2013 Porsche 911 Carrera Cabriolet: Road Trip to New York, Will Day 1 Never End?
April 10, 2013
If you didn't read Part 1 of this 2013 Porsche 911 Goes to New York series, let me catch you up: It is 8:49 p.m. mountain time and I am 568 miles into a 973-mile drive from L.A. to Salida, Colorado. I'm in eastern Utah and I'm convinced that the 911's 3:10 a.m. (adjusted for mountain time) arrival estimate is way off. At least that's what I tell myself.

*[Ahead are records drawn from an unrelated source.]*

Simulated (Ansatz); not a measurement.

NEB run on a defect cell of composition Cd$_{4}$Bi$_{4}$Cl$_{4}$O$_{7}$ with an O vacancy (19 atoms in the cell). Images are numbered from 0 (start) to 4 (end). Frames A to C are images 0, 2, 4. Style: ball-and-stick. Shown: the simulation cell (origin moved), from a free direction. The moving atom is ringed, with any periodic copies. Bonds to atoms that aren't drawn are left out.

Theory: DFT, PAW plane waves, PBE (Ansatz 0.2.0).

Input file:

Eventually, I arrive in Grand Junction, Colorado, and exit Interstate 70 in favor of the far more scenic U.S. Highway 50. I know it's very scenic, because I've read about this highway, and occasionally during this drive, I catch sight of some really tall snow-covered mountains when the moon hits them just right. I can't believe how many Fourteeners this state has. In California, we have five (my favorite being Mt. Shasta). In Colorado, they have 25. The reality, though, is that it is completely dark, and I totally miss out on some cathartic moments as I'm unable to take in the magnificence. (Already I'm lobbying my spouse for a road trip on U.S. 50 this summer. He'll come around.)
Also, it doesn't take long to understand why the Porsche's nav system has decided it will take me so long to get to Salida. First, there are a lot of speed traps. Getting through Grand Junction alone takes at least a half hour, as U.S. 50 is a major surface street here, and littered with traffic lights and low speed limits. It's maddening for the hurried traveler (tip: don't be in a hurry). Second, within an hour or two, I'm aware that we're gaining elevation. It has started to snow and the temperature is dropping fast.
This is also about when U.S. 50 gets really remote and quite twisty. It would be great fun in drier, milder weather with the 911's standard-issue summer tires, especially since the 3.4-liter boxer six-cylinder is barely fazed by the increasing altitude. I notice I'm carrying a few more revs, yes, but it still feels very potent.
But right now there's a layer of snow on the road and it's about 10 degrees Fahrenheit. I turn off my Baseball Tonight podcast and focus on driving well. The 235/40R19 (front) and 285/30R19 (rear) Pirelli Sottozero Serie II snow tires we put on prove their worth here. There's plenty of grip, and the only time I need to do any extra steering is when I hit a patch of straight-up ice. Which happens a few times like I figured it would. Overall, though, I feel confident and relaxed, or as relaxed as you can be on a narrow, slippery mountain road where no one would find me for days if I went off.
The real challenge of the night, though, comes right before I get to Salida. I think I've heard of Monarch Pass, but until now, I really had no idea it was 11,312 feet at its summit. Also, it is -1 degrees F. at the summit, and on this evening, chains are required on all commercial vehicles driving the pass. But there's no such restriction for passenger cars, so off we go.
Soon, I encounter a plow and decide to pass in what I believe is the passing lane. Honestly, it's hard to see the lines, and for most of this stretch of U.S. 50, I'm just guessing at where my lane should be and assuming drivers coming the opposite way will do the same. I pass four more plows headed west before I arrive in Salida, which is at the bottom of the pass. The 911 does fine here, too, even at the summit, as its snow tires track nicely through the layer of snow that wants to freeze as soon as it hits the ground. I'm being careful, of course, keeping my pedal and steering inputs as smooth as smooth can be.
I really want to stop at take pictures when I catch sight of the Monarch summit marker signs. But it's dark and slick, and with only two driven wheels on our 911, I'm afraid of getting stuck in snow piled up on the shoulder. Nor would I like to get hit by another car distracted by the sight of a 991-generation 911 convertible on the side of the road. So I have no great photos of this adventure, which is all the more reason to repeat the drive this summer.
Apart from the effective winter tires, our 2013 911 Carrera Cabriolet's adaptive bi-xenon headlights really make the evening for me. They are bright with a nice, even spread of light even on the low-beam settings. The high-beams are great, too, especially during the portions of U.S. 50, where I drive for 20 minutes without seeing another car. I use them to help me figure what line to take through the turns.
Finally, I arrive at the Super 8 approximately 16 hours after I left my house in L.A. The nav system was right. It's about 3 a.m. It's so late the night desk clerk taped my key packed to the office door. I don't think I'll make breakfast.